Now imagine you’ve somehow managed to navigate that quintet. Time to exhale. Your reward? Matt Carpenter.
Nope. That can’t be any fun at all.
Carpenter, of course, is one of the peskiest hitters of the past decade. Throw a pitch out of the zone, he’ll lay off. Execute your pitch to a corner, he’ll foul it off. Make a mistake? He’ll put it in the seats.
And that’s exactly what Carpenter did on Sunday afternoon in the Padres’ 7-5 victory over the D-backs at Chase Field. Those five perennial All-Stars set the table. Carpenter wasted no time cashing in the opportunities.
Carpenter finished 3-for-3 with two doubles, a home run and a sacrifice fly – good for five RBIs in his finest performance as a Padre. In truth, he has been taking excellent at-bats all year. But it wasn’t until this weekend that the results followed.
“I’ve felt like I was trending in the right direction,” Carpenter said. “Today, this series, I was able to see some of it pay off.”
The Padres took three of four games from the upstart D-backs at Chase Field, as they welcomed back Tatis and starting pitcher Joe Musgrove this weekend. At the tail end of a stretch with games on 18 consecutive days, it was an impressive early season statement.
In those four games, Carpenter finished 5-for-7 with seven RBIs. He was also pinch-hit for twice against tough left-handers and once entered as a pinch-hitter against a righty.
“It’s really similar to what I was thrown into last year with the Yankees,” Carpenter said. “You’ve got to be ready for whatever role, whatever situation. I’ve adopted that mindset: Just try to be the best version of myself to help our club that day. Whether that’s pinch-hitting or coming off the bench or playing for a righty or staying in there for a lefty -- just being ready.”
A decade ago, Carpenter was racking up 700-plus plate appearances in St. Louis. At 37, he is no longer that player. But if Carpenter gets, say, half of that workload -- and if those plate appearances are quality -- he will have been a hugely worthwhile investment.

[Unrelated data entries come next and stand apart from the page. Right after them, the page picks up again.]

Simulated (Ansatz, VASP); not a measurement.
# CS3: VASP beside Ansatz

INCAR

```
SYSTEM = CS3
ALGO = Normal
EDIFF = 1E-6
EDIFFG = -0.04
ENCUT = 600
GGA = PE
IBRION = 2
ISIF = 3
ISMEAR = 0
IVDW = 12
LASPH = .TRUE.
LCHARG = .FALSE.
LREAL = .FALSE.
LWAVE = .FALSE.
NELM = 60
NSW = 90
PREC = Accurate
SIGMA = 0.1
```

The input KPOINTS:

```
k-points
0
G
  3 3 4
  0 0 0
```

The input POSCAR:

In short: Carpenter needed to find a team like the Padres. The Padres needed to find a player like Carpenter.
“Listen, I just wanted to be part of a good team that had a legitimate chance to win a World Series -- and to have a role on it,” Carpenter said. “I felt like this was a great fit. We’ve got a really good chance to have that goal come to fruition. I’m just trying to put my piece in, however that looks.”
The Padres inked Carpenter to a two-year, $12 million contract during the winter. He was coming off a renaissance season in New York. Limited to 47 games due to injury, Carpenter posted numbers that, extrapolated over a full season, looked like peak Babe Ruth. He overhauled his swing the offseason prior, and it paid major dividends.
Now the lefty-hitting Carpenter has carved himself an impactful role on the Padres. He put together two excellent plate appearances against lefties on Sunday – a sac fly and a double. Manager Bob Melvin noted that he might not be so willing to pinch-hit for Carpenter against lefties moving forward. But with Nelson Cruz as the other half of the DH platoon, Carpenter will almost certainly continue to sit against left-handed pitching.
And in that case? What a weapon to bring off the bench.
“He’s a great hitter,” said Machado, who returned to action Sunday after resting Saturday with a sore back. “He knows what the plate is. He knows how to carry a team. And the most important part: He knows how to win. He’s a baller. He’s a gamer. He’s a guy that’s a big influence on this ballclub.”
Sweet mustache, too.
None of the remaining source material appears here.